Oakland, California
In 1968, the year before the Oakland Museum opened, New York Times architecture critic Ada Louise Huxtable wrote: “In terms of architecture and environment, Oakland may be the most thoughtfully revolutionary museum in the world.” Remarkably forward-thinking in its integration of planted and insulating roof terraces, the three-tiered, exposed-concrete structure seemed to grow organically from the park around it. Dedicated to California’s art, history, and natural sciences, the building’s three main levels were designed to step down a slope, with a veritable Gardens of Babylon cascading over the roof decks.

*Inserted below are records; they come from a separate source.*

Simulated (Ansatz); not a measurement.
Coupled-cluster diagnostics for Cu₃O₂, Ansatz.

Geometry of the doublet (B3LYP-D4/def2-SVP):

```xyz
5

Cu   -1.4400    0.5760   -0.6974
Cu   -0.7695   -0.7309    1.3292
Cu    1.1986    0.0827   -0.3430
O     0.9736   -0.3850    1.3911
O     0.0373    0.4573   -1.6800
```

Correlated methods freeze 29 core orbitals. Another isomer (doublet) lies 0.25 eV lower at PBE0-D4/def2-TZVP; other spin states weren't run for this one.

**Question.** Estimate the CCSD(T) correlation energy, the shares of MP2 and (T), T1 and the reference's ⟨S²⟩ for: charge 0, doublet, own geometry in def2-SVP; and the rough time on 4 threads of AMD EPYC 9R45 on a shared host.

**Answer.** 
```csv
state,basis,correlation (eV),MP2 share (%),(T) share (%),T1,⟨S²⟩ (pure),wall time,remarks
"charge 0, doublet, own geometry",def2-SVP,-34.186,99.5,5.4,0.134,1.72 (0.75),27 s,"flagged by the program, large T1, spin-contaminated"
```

Here, in a city with significant poverty, was an admission-free “museum for the people,” envisioned as a porous building with multiple casual entrances and exits instead of a grand front portal. Museum and park — the collaboration of architects Kevin Roche John Dinkeloo and Associates with landscape architect Dan Kiley — flowed together as a continuous public space, spanning the equivalent of five city blocks.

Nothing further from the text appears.